For Samantha McConnell, chief investment and operations officer at Willis Human Capital & Benefits, her regret is easily defined.
“[I should have] not bought bank shares with savings,” she says.
But what do other people who know better wish they had done when they were younger to secure their financial future? And what might people in their 20s and 30s learn from the mistakes or mis-steps they made along the way?
“As I’m in my mid-30s, I don’t like to think of myself as being in a position to offer life advice just yet but with mortgages, pensions (sadly all small) and savings accounts (opened, emptied and under reconstruction) under my belt, I have lived a little – from a financial perspective anyway.

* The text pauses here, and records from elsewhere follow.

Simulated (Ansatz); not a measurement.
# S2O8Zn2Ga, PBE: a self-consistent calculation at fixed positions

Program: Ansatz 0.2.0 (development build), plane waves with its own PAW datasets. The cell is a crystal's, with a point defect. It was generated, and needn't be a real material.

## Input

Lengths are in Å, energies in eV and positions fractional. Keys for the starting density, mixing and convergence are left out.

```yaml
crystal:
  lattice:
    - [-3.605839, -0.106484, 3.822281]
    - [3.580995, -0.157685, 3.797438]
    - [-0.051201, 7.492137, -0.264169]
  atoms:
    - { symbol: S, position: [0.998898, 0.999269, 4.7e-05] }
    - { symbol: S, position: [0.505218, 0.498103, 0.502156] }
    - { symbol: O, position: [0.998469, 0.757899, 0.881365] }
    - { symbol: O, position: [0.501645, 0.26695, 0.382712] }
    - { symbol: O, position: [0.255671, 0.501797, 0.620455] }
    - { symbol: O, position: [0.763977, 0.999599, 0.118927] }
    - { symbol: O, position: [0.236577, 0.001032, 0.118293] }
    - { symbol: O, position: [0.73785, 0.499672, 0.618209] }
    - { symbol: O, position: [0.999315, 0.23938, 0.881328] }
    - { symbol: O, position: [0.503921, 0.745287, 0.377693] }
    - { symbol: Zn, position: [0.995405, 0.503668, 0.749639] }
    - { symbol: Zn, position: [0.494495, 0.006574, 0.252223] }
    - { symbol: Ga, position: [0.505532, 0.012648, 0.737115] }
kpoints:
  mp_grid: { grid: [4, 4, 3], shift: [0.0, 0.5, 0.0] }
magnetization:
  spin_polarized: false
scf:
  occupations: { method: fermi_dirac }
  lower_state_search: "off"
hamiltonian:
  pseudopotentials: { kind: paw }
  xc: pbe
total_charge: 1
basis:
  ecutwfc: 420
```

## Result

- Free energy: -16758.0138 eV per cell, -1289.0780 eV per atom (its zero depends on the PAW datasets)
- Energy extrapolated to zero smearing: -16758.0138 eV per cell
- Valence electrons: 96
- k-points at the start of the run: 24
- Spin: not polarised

“My advice to my younger self would be that, if there is free money going, take it. Be it matching contributions from your employer for your pension scheme, tax savings/efficiencies or lower fees available on mortgages, utility bills etc – take it all. It’s a chore to move suppliers or apply for tax back but there is definitely a slight feeling of satisfaction when a saving is made.
“I would encourage my younger self to take the time to look at these things, as seems to be the case with all regrets, it’s what I did not do rather than what I did, that leaves the stronger memory. I think millennials are much more outward looking when it comes to seeking expert advice across all areas of life. I had thought independent financial advice was for the rich, but a periodic external view on your finances is a very worthwhile exercise.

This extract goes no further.